Professional Learning: A Focus on Feedback

Mrs Jo Butterworth 

Staff engagement in professional learning at St Aidan’s continues to be a priority for the ongoing development of individual professional growth and the opportunity to collaborate about, challenge and create shared teaching practices. During the staff professional learning days at the beginning of this term, teachers engaged in a professional learning day focused on establishing learner-centred feedback practices. Contemporary views of effective feedback practice emphasise the need for students to be taught how to play an active role in seeking, providing and using feedback to improve their learning outcomes (Brooks et al., 2021). This important shift in recognising the active role of the student in the learning and feedback process will be the focus of professional learning in 2021.

When teachers provide feedback, the aim is to close or reduce the gap between students’ learning goals and the quality of their performance. Over time, studies of the feedback process have recognised that enabling students to actively engage in dialogue with their teacher about the quality of their work is central to their success. However, the use of feedback to improve performance still remains a challenge for many secondary students, includingSt Aidan’s students, and our teachers are committed to exploring, experimenting with and evaluating feedback strategies.
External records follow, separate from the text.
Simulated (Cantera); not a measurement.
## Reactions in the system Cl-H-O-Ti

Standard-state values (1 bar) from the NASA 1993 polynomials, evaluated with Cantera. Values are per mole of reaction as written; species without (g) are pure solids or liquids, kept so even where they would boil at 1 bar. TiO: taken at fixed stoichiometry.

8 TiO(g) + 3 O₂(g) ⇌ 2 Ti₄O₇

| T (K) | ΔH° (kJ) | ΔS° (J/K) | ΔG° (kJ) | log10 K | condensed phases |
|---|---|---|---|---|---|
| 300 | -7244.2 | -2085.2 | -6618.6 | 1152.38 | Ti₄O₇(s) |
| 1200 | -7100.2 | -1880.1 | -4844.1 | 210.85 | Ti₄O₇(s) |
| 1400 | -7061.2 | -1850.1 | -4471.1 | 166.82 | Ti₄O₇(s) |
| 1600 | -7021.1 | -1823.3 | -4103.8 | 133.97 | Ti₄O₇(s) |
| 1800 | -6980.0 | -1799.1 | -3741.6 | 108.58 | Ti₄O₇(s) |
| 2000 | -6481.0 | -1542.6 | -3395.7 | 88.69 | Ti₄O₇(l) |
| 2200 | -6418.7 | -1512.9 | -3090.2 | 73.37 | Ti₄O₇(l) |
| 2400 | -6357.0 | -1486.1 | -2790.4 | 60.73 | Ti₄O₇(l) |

Heads of Faculty play a central role in facilitating the implementation, experimentation and evaluation of feedback practices. Specific professional learning activities focus on:

  • Making sense of assessment criteria

  • Learning how to engage students in dialogue about the quality of their work

  • Refining our understanding of effective modelling practices

  • Learning how to create peer assessment opportunities.

The Australian Institute for Teaching and School Leadership (AITSL) recognises the important role of feedback in the learning process. AITSL have drawn on the work of Hattie and Timperley (2007) who suggested that for students to be able to respond to feedback than the learning environment needs to be guided by three questions:

  • Where am I going? (What are the goals?)

  • How am I going? (What progress is being made toward the goal?)

  • Where to next? (What activities do I need to do now to make better progress?)

https://www.aitsl.edu.au/docs/default-source/feedback/aitsl-feedback-factsheet.pdf?sfvrsn=2b2dec3c_4

These questions will guide St Aidan’s professional learning approach to building a feedback culture that values the creation of a learner-centred environment. In turn, this will develop students’ capacity to become self-regulated learners, able to tackle complex understandings across subject areas and beyond school.